Jonathan Culler on M. H. Abrams (1912–2015)
M. H. Abrams, 2008. Photo: Cornell University Photography.

M. H. ABRAMS, who died at age 102 in April, was an almost mythical figure in literary studies, and not just because he remained intellectually active to the end (Norton published his The Fourth Dimension of a Poem in his one-hundredth year). He was the inventor and general editor of the Norton Anthology of English Literature, the first and dominant anthology presenting the literary canon, and for nearly fifty years he presided over the gradual expansion of that canon, adding more women and minority authors in every edition.

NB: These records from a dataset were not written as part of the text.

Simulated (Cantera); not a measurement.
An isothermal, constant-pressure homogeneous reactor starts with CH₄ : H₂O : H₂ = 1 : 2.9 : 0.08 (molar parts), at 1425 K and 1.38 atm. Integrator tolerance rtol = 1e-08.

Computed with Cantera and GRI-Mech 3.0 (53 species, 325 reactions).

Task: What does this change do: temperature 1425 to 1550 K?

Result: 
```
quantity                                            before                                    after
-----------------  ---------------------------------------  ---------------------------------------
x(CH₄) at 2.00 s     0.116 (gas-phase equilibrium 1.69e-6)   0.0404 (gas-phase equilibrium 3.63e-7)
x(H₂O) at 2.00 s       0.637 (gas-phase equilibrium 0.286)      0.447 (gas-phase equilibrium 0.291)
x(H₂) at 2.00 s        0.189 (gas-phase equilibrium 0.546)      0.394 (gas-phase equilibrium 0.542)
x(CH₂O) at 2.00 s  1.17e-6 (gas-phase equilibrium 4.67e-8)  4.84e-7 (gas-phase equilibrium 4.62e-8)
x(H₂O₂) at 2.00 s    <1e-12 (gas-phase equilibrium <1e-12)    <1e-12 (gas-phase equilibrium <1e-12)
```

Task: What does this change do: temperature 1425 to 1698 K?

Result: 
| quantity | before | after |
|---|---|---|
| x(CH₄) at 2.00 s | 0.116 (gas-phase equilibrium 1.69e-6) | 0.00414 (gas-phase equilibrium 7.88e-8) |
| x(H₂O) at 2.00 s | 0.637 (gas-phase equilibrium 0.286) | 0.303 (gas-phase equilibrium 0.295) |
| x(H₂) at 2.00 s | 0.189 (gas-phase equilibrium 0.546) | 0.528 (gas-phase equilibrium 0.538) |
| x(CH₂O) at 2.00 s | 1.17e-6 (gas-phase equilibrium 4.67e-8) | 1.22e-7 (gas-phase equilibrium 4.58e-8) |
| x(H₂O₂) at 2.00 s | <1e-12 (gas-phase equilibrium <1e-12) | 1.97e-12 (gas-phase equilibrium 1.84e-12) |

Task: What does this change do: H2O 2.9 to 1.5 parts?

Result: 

He was also, as Wayne Booth hyperbolically put it, “the best historian of ideas, as ideas relate to literature and literary criticism, that the world has known.” His Natural Supernaturalism (1973) is a grand synthesis of Romantic literature and philosophy, exploring in particular the secularization of structures of religious thought as an animating force in nineteenth-century culture. The Mirror and the Lamp (1953), his most famous book, was a groundbreaking study of conceptions of literature and the shift from theories of literature as mimesis to literature as expression. It presented itself as the history of an intellectual transformation, but, more importantly, in outlining different possible theories of literature, for the first time it made the study of literary theory and theories an explicit topic of academic inquiry. With its eminently respectable roots, The Mirror and the Lamp worked to validate the study of critical theory as central to the humanities.

Another contribution to critical theory is his A Glossary of Literary Terms, which he continued to edit and augment into his nineties; its modest title conceals succinct essays on all the topics germane to thinking about literature and culture. Unfortunately, the publisher, taking this as a textbook with a captive market, has priced it so exorbitantly that few people buy it. Abrams made his reputation as an intellectual historian, concentrating on Romantic literature, critical thought, and philosophy, but in his nineties he developed a new interest in the acoustic aspects of poems and how a reader’s experience of articulating the poem’s sounds contributes to its effects. He called this “the fourth dimension of a poem” and beautifully performs these effects in readings available on YouTube.

The Mirror and the Lamp opens with this sentence: “The development of literary theory in the lifetime of Coleridge was to a surprising extent the making of the modern critical mind.” “Surprising” because he argues that critical theories we had thought of as post-Romantic, if not anti-Romantic, have their roots in the Romantic period. Analyzing critical theories as networks of metaphors—the work of art as an organism, for instance—he set the stage for the deconstructive analysis of the assumptions sedimented in the figurative logic of intellectual systems, though he himself would only in jest acknowledge such monstrous progeny. Declaring himself an “unreconstructed humanist,” he resisted the explorations of structuralism, Marxism, psychoanalysis, new historicism, and deconstruction, which decline to make the individual subject an origin but treat subjects as effects of impersonal forces that operate through them.

But while he might have done battle with various isms in essays for the public arena, at home at Cornell, where he spent his entire teaching career, he was a benign figure, a supporter even of colleagues like me who were championing such things as structuralism and deconstruction, and he did not, for instance, oppose my succeeding him as the Class of 1916 Professor of English, a chair on which he had conferred great distinction.

Though one of the preeminent critics of the century, he had none of the qualities we associate with academic superstars. He did not fly around the country speaking at conferences or in prestigious lecture series; he declined visiting professorships, preferring to remain at home in Ithaca. He did not seek academic power, either within the university or in professional organizations. He did not want a center of some sort to direct, though he worked to help found the National Humanities Center in North Carolina. He was never president of anything.

He was a great supporter of Cornell sports, especially the football team, and in his nineties was made honorary co-captain and allowed to call the toss of the coin at homecoming. He claimed never to have missed a home game until his one-hundredth year. This unreconstructed humanist was an incurable optimist, not only about the prospects of Cornell football but also about Ithaca weather. We were delighted that he was able to travel to Washington in 2014 to receive the National Humanities Medal from President Obama.

Jonathan Culler is Class of 1916 Professor of English and Comparative Literature at Cornell University and the author of Structuralist Poetics (1975), On Deconstruction (1983), and of Theory of the Lyric (June 2015).